Examinee Report with Scaffolding and a Few Numbers

Sample Report: This report is intended to be interactive but there is a limit to what I can do in this platform. You need to have this in hand to make sense of what I am about to say.

PDF Version of what I am about to say: New Report

The sample report is hardly the be all and end all of examinee reports. It would probably make any graphics designer cry but it does have the important elements: identification, results, details, and discussion. While I have crammed it on to one 8.5×11 page, it highest and best incarnation would be interactive. The first block is the minimum, which would be enough to satisfy some certifying organizations if not the psychometricians. The remaining information could be retrieved en masse for the old pros or element by element to avoid overwhelming more timid data analysts. All (almost[1]) the examinee information needed to create the report[2] can be found in the vector of residuals: yni = xni pni.

Comments in the sample are intended to be illustrative of the type of comments that should be provided, more positive than negative, supportive not critical. They should enforce what is shown in the numbers and charts but should provide insights into things not necessarily obvious, but suggestive of what one should be considering. Real educators in the real situation will without doubt have better language and more insights.

There should also be pop-ups for definitions of terms and explanations of charts and calculations, for those who choose to go that route. I have hinted at the nature of those help functions in the endnotes of the report. The complete Help list should not be what I think needs explaining but should come from the questions and problems of real users.

There are many issues that I have not addressed. Most testing agencies will want to put some promotional or branding information on the screen or sheet. That should never include the contact information for the item writers or psychometricians, but can include the name of the governor or state superintendent for education. I have also omitted any discussion of more important issues like how to present longitudinal data, which should become more valuable, or how to deal with multiple content areas. There’s a limit to what will go on one page but that should not be a restriction in the 21st Century. Nor should the use of color graphics.
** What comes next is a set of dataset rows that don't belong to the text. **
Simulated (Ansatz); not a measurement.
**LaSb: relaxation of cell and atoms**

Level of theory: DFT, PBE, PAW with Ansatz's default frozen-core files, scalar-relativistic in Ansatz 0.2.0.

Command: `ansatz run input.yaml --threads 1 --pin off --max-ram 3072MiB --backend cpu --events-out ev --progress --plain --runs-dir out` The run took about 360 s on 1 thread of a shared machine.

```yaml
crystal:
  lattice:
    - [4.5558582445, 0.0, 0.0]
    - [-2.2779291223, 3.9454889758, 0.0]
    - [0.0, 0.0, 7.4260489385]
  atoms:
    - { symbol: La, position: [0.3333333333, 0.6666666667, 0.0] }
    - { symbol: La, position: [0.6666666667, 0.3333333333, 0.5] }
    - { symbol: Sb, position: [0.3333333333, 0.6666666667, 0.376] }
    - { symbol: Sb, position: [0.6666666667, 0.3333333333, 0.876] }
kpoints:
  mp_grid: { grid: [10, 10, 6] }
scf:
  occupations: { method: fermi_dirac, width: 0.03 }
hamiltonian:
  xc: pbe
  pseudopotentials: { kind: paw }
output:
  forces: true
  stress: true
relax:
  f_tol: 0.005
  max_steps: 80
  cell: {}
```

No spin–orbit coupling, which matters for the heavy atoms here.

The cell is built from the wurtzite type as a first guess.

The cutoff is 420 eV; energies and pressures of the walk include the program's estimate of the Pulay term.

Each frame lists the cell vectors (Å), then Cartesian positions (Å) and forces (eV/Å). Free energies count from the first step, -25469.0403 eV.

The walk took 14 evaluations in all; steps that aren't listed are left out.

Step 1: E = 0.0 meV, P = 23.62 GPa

Discussion for the Non-Faint of Heart

This report was generated for a person taking a rather sloppy computer adaptive test, with 50 multiple choice items, and five item clusters, four with 10 or 11 items and one [E] with 8 items. One cluster [E] was manipulated to disadvantage this candidate. I call it rather sloppy because the items cover a four logit range and I doubt if I would have stopped the CAT with the person sitting right on the decision line. (Administering one more item at the 500-GRit level would have a 50% probability of dropping Ronald below the Competent line.) Nonetheless, plus and minus two logits is sufficiently narrow to make it unlikely that any individual responses will be very surprising, i.e., it is difficult to detect anomalies. Or maybe it excludes the possibility of anomalies happening. I’ll take the later position.

Reporting for a certification test, all you really need is the first block, the one with no numbers. It answers the question the candidate wants answered; in this case, the way the candidate wanted it answered. The psychometrician’s guild requires the second block, the one with the numbers, to give some sense of our confidence in the result. Neither of these blocks is very innovative.

To be at all practicable, the four paragraphs of text need to be generated by the computer but they aren’t complicated enough to require much intelligence, artificial or otherwise. The first paragraph, one sentence long, exists in two forms: the Congratulations version and the Sorry, not good enough version. Then they need to stick in the name, measure, and level variables and it’s good to go.

The first paragraph under ‘Comments’ is based on the Plausible Range and Likelihood of Levels values to determine the message, depending on whether the candidate was nervously just over a line, annoyingly almost to a line, or comfortably in between.

Paragraph two relies on the total mean square (either unweighted or weighted, outfit or infit) to decide how much the GRit scale can be used to interpret the test result. In this simulated case, the candidate is almost too well behaved (unweighted mean square = 0.79) so it is completely justifiable to describe the person’s status by what is below and what is above the person’s measure. The chart that shows the GRit scale, the keyword descriptors, the person’s location and Plausible Range, and the item residuals has everything this paragraph is trying to say without worrying about any mean squares.

Paragraph three uses the Between Cluster Mean Squares to decide if there are variations worth talking about. [In the real world, the topic labels would be more informative than ABC and should be explained in a pop-up help box.] In this case, the cluster mean squares (i.e., [the sum of y] squared divided by the sum of pq, for the items in the cluster) are 2.7 and 1.9 for clusters E and C, which are on the margin of surprise.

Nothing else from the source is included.